Logan (March 3) – Hugh Jackman pops his claws for one last adventure as Wolverine. The James Mangold–directed movie is the Australian actor’s ninth time under the mutton-chops, but this time the superhero is barely scraping by in a future where mutants are virtually extinct and his healing isn’t as fast as it used to be.

T2: Trainspotting (March 3) – Twenty years after the original U.K. cult classic made a star out of Ewan McGregor and director Danny Boyle, the boys are back together, graduating from heroin-fueled scams to pilfering the porn industry.

The Fate of the Furious (April 14) – Can Vin Diesel get more mileage out of this car chase franchise without the late, great Paul Walker in the passenger seat? That answer may be unclear, but most of the saga’s fans will probably buckle up for another ride.

The Lost City of Z (April 14) – This film adaptation of David Grann’s 2009 book about the real-life failed expedition to unearth an ancient city in the Amazon jungle is quite the find. Starring Sons of Anarchy vet Charlie Hunnam and Twilight-er Robert Pattinson, the movie will make a theatrical run as well as stream on that other Amazon.

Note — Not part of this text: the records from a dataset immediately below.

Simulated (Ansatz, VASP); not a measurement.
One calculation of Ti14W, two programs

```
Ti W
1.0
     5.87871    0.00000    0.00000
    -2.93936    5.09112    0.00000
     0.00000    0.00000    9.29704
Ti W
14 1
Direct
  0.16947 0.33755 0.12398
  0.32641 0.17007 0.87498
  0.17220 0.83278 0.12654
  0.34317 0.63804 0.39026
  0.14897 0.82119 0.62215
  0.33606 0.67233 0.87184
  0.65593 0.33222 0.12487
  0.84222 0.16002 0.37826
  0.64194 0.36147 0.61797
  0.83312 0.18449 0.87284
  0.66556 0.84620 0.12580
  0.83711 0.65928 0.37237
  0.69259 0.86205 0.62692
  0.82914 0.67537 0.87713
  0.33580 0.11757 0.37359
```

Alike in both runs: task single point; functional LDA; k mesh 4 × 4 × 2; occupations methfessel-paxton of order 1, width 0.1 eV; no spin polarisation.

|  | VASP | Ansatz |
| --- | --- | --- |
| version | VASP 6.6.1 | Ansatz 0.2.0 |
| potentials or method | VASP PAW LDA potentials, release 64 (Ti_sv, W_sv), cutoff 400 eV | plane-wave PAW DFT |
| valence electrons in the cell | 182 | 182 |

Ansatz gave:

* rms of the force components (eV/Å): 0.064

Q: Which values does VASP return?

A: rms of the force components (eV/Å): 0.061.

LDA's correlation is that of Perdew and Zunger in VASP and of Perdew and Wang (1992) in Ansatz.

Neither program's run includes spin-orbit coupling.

Guardians of the Galaxy, Vol. 2
A scene from ‘Guardians Of The Galaxy Vol. 2’ (Marvel Studios)

Guardians of the Galaxy Vol. 2 (May 5) – Chris Pratt, Zoe Saldana, and the rest of Marvel’s space-faring band of superheroes head into uncharted territory. No, not some new quadrant of space, but into the expectations of how to follow up 2014’s most surprising blockbuster with a second adventure as big as Ego the Living Planet (who’s played by Kurt Russell in the movie).

Alien: Covenant
Katherine Waterston as Daniels in ‘Alien: Covenant’ (Mark Rogers/20th Century Fox)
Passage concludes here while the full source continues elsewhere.